Judgment in default of defence – Application to set aside – Proceedings stayed to enable compliance with pre-action protocol including mediation – Claimant entering judgment following aborted mediation hearing and after stay expiring – Claimant consenting to setting aside judgment following service of defence – Liability for costs of application to set aside – Whether claimant acting unreasonably in entering judgment – Costs awarded in favour of defendant

In 2008, the claimant brought proceedings against the defendant relating to its alleged liability for defects in a concrete floor slab that the defendant had built at the claimant’s nursery. The defendant maintained that it was not at fault but that the problems resulted from design defects for which another contractor was responsible. The parties twice asked the court to stay the proceedings to enable them to comply with the Pre-Action Protocol for Construction and Engineering Disputes, into which they wanted to incorporate a mediation hearing. The mediation was due to take place in April 2009, after the expiry of the stay, but was cancelled at the last minute when the defendant refused to participate owing to concerns that the mediation would achieve no useful purpose without the participation of the other contractor, which had indicated that it would not be attending. A few days later, the claimant obtained judgment in default of defence against the defendant.

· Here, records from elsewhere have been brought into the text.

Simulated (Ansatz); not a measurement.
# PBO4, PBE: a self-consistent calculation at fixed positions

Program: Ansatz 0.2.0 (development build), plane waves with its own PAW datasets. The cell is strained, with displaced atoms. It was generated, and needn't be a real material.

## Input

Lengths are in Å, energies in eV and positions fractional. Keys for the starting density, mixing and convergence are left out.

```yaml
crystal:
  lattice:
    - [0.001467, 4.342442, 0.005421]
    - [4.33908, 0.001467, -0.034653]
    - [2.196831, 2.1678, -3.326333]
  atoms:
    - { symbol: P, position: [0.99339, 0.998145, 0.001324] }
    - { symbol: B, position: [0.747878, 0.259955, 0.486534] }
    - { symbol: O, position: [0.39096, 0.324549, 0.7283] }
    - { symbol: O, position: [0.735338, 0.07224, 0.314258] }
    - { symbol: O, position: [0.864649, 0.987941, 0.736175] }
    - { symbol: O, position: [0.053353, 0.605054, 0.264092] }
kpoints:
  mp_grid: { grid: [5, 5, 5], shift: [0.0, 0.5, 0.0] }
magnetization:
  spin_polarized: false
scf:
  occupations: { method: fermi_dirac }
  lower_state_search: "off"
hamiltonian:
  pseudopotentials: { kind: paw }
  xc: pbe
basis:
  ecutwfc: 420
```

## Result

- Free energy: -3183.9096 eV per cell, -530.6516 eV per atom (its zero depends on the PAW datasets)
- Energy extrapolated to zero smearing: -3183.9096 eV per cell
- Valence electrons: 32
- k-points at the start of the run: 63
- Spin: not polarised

The defendant applied to set aside the judgment pursuant to CPR 13. The claimant opposed that application and further sought an order that the defendant pay, on an indemnity basis, the costs wasted by its late decision to withdraw from the mediation. The day before the hearing of the application, the defendant served a detailed defence. The claimant thereupon agreed that the judgment in default should be set aside and the defendant’s application should be allowed by consent. A dispute arose as to who should bear the costs of the application. The claimant contended that the defendant should pay its costs, since its consent to the setting aside of the judgment had been caused by the defendant’s last-minute service of a defence. The defendant, however, submitted that costs should be awarded against the claimant on the ground that the judgment in default should not have been entered in the first place.

Held: The defendant was awarded its costs of the application to set aside judgment in default; the claimant was awarded its costs of the cancelled mediation hearing.

(1) There was no irregularity in the judgment in default within the meaning of CPR 13.2. The claimant had technically been entitled to enter judgment since the parties had, owing to their concentration on the mediation hearing, omitted to seek an extension of the stay previously granted by the court. However, the fact that a claimant was technically able to enter judgment in default did not mean that it was entitled to do so, if it had known that the defendant had a real prospect of defending the claim and therefore of setting aside such judgment. If a claimant entered judgment in default, in circumstances where it was enabled to do so by some technical glitch but was aware that the defendant had a real prospect of successfully defending the claim, it would be liable for the costs consequences of that decision. The claimant had acted unreasonably in seeking to enter judgment in default. The cancellation of the mediation by the defendant was not a proper excuse for the claimant’s decision to apply for judgment in default without reference to the defendant’s solicitor and in the knowledge that such an application would have be resisted had the defendant been so notified. The claimant accepted that the defendant did have a real prospect of successfully defending the claim. Consequently, the judgment in default had been obtained in an improper manner as a result of unreasonable conduct, and this was a “good reason” for setting aside the judgment, within the meaning of CPR 13.3(b). The defendant was entitled to its costs of the application to set aside.

(2) The defendant should not have cancelled the mediation hearing at short notice in circumstances where it formed an agreed part of the pre-action protocol process and, without the mediation, the pre-action protocol requirement for a without-prejudice meeting between the claimant and defendant could be fulfilled. Consequently, the defendant should pay the claimant’s wasted costs because of the late cancellation, but not on an indemnity basis since the defendant’s decision to withdraw had been made bona fides, albeit incorrectly. The assessment of wasted costs was properly a matter for agreement between the parties or, failing such agreement, for the costs judge. It was not a matter for the judge assigned to the case; consequently, no summary assessment would be made: Bovis Homes Ltd v Kendrick Construction Ltd [2009] EWHC 1359 (TCC) applied.

Thomas Crangle (instructed by Coffin Mew LLP, of Southampton) appeared for the claimant; Gideon Scott Holland (instructed by Shadbolt LLP, of Reigate) appeared for the defendant.